Friday, September 5, 2014

Week 3 Essay Assessment: The Odyssey

Assessment:  The Odyssey

  For this week's essay option, I decided to look back at my reading of The Odyssey and make an assessment for this unit.  I thought this was a well rounded and easy to read unit compared to most of the other units that I have gone through so far.  The majority of sections in  The Odyssey unit were very good and flowed together very nicely, compared to its Iliad counterpart which felt very disconnected.  However, I did find a couple of sections in the Odyssey unit unnecessary and should be replaced with others.  My main qualm was with the sections involving the ghosts.  While they are definitely an important part of the epic that Homer gives us, I felt like they could have been put as just as an introduction summary for another section.  We are given a long section over a fairly unimportant character who is only mentioned with by his unfortunate death prior to the trip to the underworld.  Also, the ghosts of famous women section, at least in my opinion, was pointless because the majority of these women haven't been brought up in previous sections or they are not commonplace names.  The sections over Agamemnon and Achilles were all right, they did bring some conclusion if you had read The Iliad, but they did bring in new information that didn't fit very well, such as Achilles having a son who fought in the Trojan War also.  The Ghost of Ajax was in my opinion decent.  My main problem was that it was extremely short and again brought in information that didn't further the Odyssey.  

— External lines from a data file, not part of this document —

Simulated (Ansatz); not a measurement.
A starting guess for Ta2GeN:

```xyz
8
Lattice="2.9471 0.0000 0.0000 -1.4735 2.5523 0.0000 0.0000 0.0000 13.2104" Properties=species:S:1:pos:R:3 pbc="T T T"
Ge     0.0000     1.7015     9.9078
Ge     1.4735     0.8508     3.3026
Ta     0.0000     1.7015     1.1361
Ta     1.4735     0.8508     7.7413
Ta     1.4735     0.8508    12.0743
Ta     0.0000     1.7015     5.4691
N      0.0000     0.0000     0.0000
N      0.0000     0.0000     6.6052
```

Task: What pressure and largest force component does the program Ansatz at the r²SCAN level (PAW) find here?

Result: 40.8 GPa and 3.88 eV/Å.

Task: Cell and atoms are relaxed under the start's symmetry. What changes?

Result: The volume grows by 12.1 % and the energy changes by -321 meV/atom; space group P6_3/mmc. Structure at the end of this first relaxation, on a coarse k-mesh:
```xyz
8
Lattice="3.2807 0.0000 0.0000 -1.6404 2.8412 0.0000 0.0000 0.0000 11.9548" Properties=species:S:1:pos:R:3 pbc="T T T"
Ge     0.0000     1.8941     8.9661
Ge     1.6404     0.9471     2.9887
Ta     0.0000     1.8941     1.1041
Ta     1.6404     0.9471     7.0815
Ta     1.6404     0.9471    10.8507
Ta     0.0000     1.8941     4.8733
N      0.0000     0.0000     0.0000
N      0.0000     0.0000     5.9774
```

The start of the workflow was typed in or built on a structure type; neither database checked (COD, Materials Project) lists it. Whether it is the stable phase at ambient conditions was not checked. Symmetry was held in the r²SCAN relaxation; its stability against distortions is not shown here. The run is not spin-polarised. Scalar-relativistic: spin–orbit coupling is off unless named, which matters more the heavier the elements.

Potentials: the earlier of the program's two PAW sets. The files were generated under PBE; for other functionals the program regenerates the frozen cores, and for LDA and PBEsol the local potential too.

Odysseus.  Web Source:  Hellenica

   In summation, I felt like these 6 or so sections took up too much of the reading and detracted from the total story.  In fact most of the information was summed up at the beginning of The Sirens, Scylla, and Charybdis, where it says that Odysseus got information on the Sirens, Scylla, and Charybdis.  Instead, while I don't know whether this would have worked, but I would have preferred to have some information on when he returns home or even other adventures along the way.  I understand it might not have worked due to a large portion of the book remaining, but I felt like better sections could have been used.  When I finished the Odyssey, I felt like I had watched parts of, for example, the Lord of the Rings where Frodo is on his adventure to Mordor to destroy the One Ring, but never actually saw him destroy it and instead maybe stopped halfway through.  Sure, the majority of parts were good, but without the conclusion you are left somewhat wanting.